SimVLM Simple Visual Language Model Pretraining with Weak Supervision
[simvlm
multimodal
prefix-lm
masked-region-classification
word-patch-alignment
contrastive-loss
word-region-alignment
deep-learning
image-text-matching
transformer
]
This is my reading note for SimVLM: Simple Visual Language Model Pretraining with Weak Supervision. SimVLM reduces the training complexity by exploiting large-scale weak supervision, and is trained end-to-end with a single prefix language modeling objective
Introduction
In order to capture the alignment between images and text, previous methods have extensively exploited two types of human-labeled datasets from multiple sources, which typically consist of the following steps. Firstly, object detection datasets are used to train a supervised object detector (OD) which allows further extracting region-of-interest (ROI) features from images Next, datasets with aligned image-text pairs are used for MLM pretraining of a fusion model that usually takes as input the concatenation of the extracted ROI features and the paired text (p. 2)
Related Work
Multiple cross-modality loss functions have been proposed as part of the training objectives, for example:
- image-text matching (p. 2)
- masked region classification/feature regression ( (p. 2)
- contrastive loss (p. 3)
- word-region alignment (p. 3)
- word-patch alignment (p. 3)
Our work by contrast, follows a minimalist approach that takes raw image inputs and makes use of only the language modeling loss, without resorting to auxiliary models like faster R-CNN for image region detection (p. 3)
Proposed Method
BACKGROUND
The bidirectional Masked Language Modeling (MLM) has been one of the most popular selfsupervised training objectives for textual representation learning. As demonstrated by BERT (Devlin et al., 2018), it is based on the idea of denoising autoencoder such that the model is trained to recover the corrupted tokens in a document (p. 3)
Alternatively, the unidirectional Language Modeling (LM) trains the model to directly maximize the likelihood of the sequence x under the forward autoregressive factorization (p. 3)

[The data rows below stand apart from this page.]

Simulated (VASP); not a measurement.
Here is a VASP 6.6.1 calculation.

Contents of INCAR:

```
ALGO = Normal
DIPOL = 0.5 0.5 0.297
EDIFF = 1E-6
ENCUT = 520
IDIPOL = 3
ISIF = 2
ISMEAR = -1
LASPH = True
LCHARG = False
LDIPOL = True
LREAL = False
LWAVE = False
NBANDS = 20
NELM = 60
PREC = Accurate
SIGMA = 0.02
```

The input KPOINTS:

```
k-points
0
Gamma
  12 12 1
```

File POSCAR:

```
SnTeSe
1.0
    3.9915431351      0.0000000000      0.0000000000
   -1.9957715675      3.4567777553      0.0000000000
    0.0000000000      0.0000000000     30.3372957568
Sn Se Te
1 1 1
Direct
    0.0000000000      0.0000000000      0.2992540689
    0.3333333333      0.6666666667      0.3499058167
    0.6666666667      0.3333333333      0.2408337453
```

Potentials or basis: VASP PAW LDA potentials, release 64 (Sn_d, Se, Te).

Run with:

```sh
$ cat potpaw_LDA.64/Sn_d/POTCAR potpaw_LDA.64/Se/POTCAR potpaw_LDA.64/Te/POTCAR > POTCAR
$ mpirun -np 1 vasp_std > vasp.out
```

PROPOSED OBJECTIVE: PREFIX LANGUAGE MODELING
PrefixLM differs from the standard LM such that it enables bi-directional attention on the prefix sequence (e.g. x<Tp in Eq. (3)), and only conducts autoregressive factorization on the remaining tokens (p. 4)
Intuitively, images can be considered as prefix for their textual descriptions as they often appear before text in a web document. Therefore, for a given image-text pair, we prepend image feature sequence of length Ti to the text sequence, and enforce the model to sample a prefix of length Tp ≥ Ti to calculate LM loss on text data only (p. 4)
EXPERIMENTS
Ablation Study
First, we compare encoder-decoder models with decoder-only models of comparable model size, and find that decoder-only model performs significantly worse on VQA. This suggests the inductive bias of separating bidirectional encoding from unidirectional decoding is beneficial for joint VL representation learning. Next, we study the effectiveness of pretraining objectives and results show that the PrefixLM objective outperforms both span corruption (Raffel et al., 2019) and naive LM, illustrating the importance of using a unified objective formulation for both image-text and text-only data. Moreover, we ablate the contribution of datasets. While weakly aligned image-text data are required for bridging the gap between visual and textual representations, text-only corpora also improves the model quality. This is probably because textual signals are extremely noisy in the former and thus the model relies on the later to acquire better language understanding. In addition, we experimented with 10% ALIGN and CC-3M (Sharma et al., 2018) datasets, and confirms the importance of data scaling. We then study the effect of the convolution stage and find it critical for VL performance. Following Dai et al. (2021), we experiment with using either the first 2/3/4 ResNet Conv blocks, and empirically observe that the 3 conv block setup works best. This indicates that image and text have different levels of representation granularity and thus utilizing contextualized patches is beneficial. (p. 9)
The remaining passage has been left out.